Configuration parameters

When the library is initialized calling distdir_initialize, a t_config structure is internally created. It contains the settings of the library which can be specified as environment variables or using API functions. At the moment, the following settings are supported:

exchanger type: it can be specified using the environment variable DISTDIR_EXCHANGER or the API function set_config_exchanger
verbose mode: it can be specified using the environment variable DISTDIR_VERBOSE or the API function set_config_verbose

The exchanger type specifies the type of exchange. An enumerator is defined internally:

IsendIrecv1=0 : each buffer to be sent is filled and then sent with a call to MPI_Isend, while all the buffers to be received are received with a call to MPI_Irecv, then MPI_Waitall is called and the received buffers are unpacked into the field data array
IsendIrecv2=1 : all buffers to be sent are first filled and then sent with calls to MPI_Isend, while all the buffers to be received are received with calls to MPI_Irecv, then MPI_Waitall is called and the received buffers are unpacked into the field data array
IsendRecv1=2 : each buffer to be sent is filled and then sent with a call to MPI_Isend, then MPI_Waitall l is called. Finally, all the buffers to be received are received with a call to MPI_Recv and as the final step all the received buffers are unpacked into the field data array
IsendRecv2=3 : each buffer to be sent is filled and then sent with a call to MPI_Isend, then MPI_Waitall is called. Finally, all the buffers to be received are received with a call to MPI_Recv and immediately unpacked into the field data array.
IsendIrecv1NoWait=4 : same as IsendIrecv1 but the sending messages are waited during the next call to the function or during the call to delete_exchanger. It can be used only when the sending processes and the receiving processes do not overlap, i.e. concurrent implementations.
IsendIrecv2NoWait=5 : same as IsendIrecv2 but the sending messages are waited during the next call to the function or during the call to delete_exchanger. It can be used only when the sending processes and the receiving processes do not overlap, i.e. concurrent implementations.
IsendRecv1NoWait=6 : same as IsendRecv1 but the sending messages are waited during the next call to the function or during the call to delete_exchanger. It can be used only when the sending processes and the receiving processes do not overlap, i.e. concurrent implementations.
IsendRecv2NoWait=7 : same as IsendRecv2 but the sending messages are waited during the next call to the function or during the call to delete_exchanger. It can be used only when the sending processes and the receiving processes do not overlap, i.e. concurrent implementations.
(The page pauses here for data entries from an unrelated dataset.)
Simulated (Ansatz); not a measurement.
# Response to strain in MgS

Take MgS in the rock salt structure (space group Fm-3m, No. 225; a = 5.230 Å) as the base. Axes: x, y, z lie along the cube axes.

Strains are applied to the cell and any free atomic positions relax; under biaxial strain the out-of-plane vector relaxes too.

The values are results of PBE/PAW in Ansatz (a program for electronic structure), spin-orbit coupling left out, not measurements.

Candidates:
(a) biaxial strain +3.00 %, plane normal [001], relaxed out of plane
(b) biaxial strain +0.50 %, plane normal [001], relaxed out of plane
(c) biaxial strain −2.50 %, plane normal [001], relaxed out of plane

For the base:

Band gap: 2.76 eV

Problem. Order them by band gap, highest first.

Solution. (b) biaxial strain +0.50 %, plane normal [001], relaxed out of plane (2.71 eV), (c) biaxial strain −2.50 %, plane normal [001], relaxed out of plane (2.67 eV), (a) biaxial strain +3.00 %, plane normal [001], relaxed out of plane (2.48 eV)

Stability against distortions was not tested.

The default exchanger is IsendIrecv1. The environment variable would set this parameter globally, while the API allows to set it per t_exchanger object. This means that given the same map, fields exchanged with different exchangers but having the same communication path, can use different type of exchange. In this case the API function must be called before the call to new_exchanger, which creates a t_exchanger object.

The verbose mode specifies if the library should run in verbose mode or not. An enumerator is defined internally:

verbose_true=0
verbose_false=1

This parameter is self explanatory.

Mapping 3D fields

The mapping of 3D fields is computationally more expensive and the choice of the RD decomposition is crucial to achieve good performance in computing the exchange pattern (t_map object). The idea of the library to tackle this problem is to optimize the mapping algorithm for 2D fields and then adapt it to the third dimension. This is straightforward if an application used only 2D domain decomposition, such as many climate and NWP applications.

In this case, the optimal way to use the library is to create a t_map object for the exchange of 3D fields in two stages:

create a t_map object calling the new_map API function and providing the global indices of the 2D decomposition for the first vertical level
use the t_map object to create another t_map object which extrapolate the exchange pattern in the third dimension, where there is no domain decomposition. This is achieved using the extend_map_3d API function which requires the t_map object based on the 2D decomposition on a single vertical level and the number of level on which the user wants to extrapolate the t_map object. A new t_map object is created and can be used to create the t_exchanger objects, thus the initally create t_map object can be immediately deleted.

The creation of maps with extrapolation is very convenient and it should provide optimal performance. However, it is not applicable to a large range of applications. In particular, this method is not applicable to applications having 3D domain decomposition, such as any CFD application.

In this case, the new_map function must be used directly to create the t_map object for 3D fields. However, the user can provide an additional argument to the function which allows to create bucket strides based on the 2D global domain. The stride parameter should have the value of the number of points in the global 2D domain. Internally, the library is creating buckets based on the stride parameter which are identical to the ones which would be generated with a 2D slice of the same field. Then, the buckets are strided and there will be one stride of each bucket on each vertical level of the 3D field. Then, the forward mapping to the RD decomposition and the backward mapping to the original decomposition is done as usual. The 3D mapping done in this way is still significantly more computationally expensive than the 2D mapping but it is expected to still provide good performance which covers a wide range of applications.

Exchanger methods

In the Configuration parameters section, the different exchanger types supported by the library have been already introduced and explained.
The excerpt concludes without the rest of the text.